Dear founder,

The journey to product-market fit is always fascinating, and my experience with Podscan has been particularly enlightening — and challenging.

While we’re not yet profitable, we’re getting closer every month, and I want to share some insights about how we’re finding our way there.

🎧 Listen to this on my podcast.

From the start, I struggled with clarity about what Podscan was going to be. The potential seemed vast: with transcripts and insights from every podcast conversation out there, what couldn’t we do? We could be an alerting system, a mention tracking platform, a tool for downloading someone’s entire “thoughtscape,” or even a comprehensive data platform for analyzing podcast trends across time, categories, and geographic regions.

All of these are valid use cases, and people actually use Podscan for each of them. But as a solopreneur, focusing on multiple directions simultaneously is challenging. Each use case requires different positioning, different product emphasis, and different ways of communicating value.

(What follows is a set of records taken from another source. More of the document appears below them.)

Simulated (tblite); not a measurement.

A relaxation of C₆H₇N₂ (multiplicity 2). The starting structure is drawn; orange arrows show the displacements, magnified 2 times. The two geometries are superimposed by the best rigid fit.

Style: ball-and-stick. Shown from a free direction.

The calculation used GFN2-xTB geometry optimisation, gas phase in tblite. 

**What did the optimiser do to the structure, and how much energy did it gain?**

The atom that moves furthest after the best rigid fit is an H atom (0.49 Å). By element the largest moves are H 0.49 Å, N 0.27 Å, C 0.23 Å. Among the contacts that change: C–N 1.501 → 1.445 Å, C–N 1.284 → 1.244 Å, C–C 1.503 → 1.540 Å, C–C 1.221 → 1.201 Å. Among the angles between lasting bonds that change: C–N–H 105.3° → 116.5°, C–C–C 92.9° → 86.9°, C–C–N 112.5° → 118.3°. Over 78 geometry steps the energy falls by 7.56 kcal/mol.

When talking to a podcast marketing agency, they don’t care about data extraction file formats or API specifications – they need to know if they can effectively place their clients on podcasts. Conversely, businesses building on top of Podscan’s firehose of transcript data don’t need our alert tracking component; they just want reliable access to raw data.

Finding Our Focus

While juggling these different possibilities, a pattern emerged: there’s one particular customer type for whom Podscan’s value is immediately apparent – podcast agencies. When they log in, they instantly understand how they can search for podcasts, track their clients’ names, and get notifications that help them place their clients on shows. It’s a clear, actionable value proposition.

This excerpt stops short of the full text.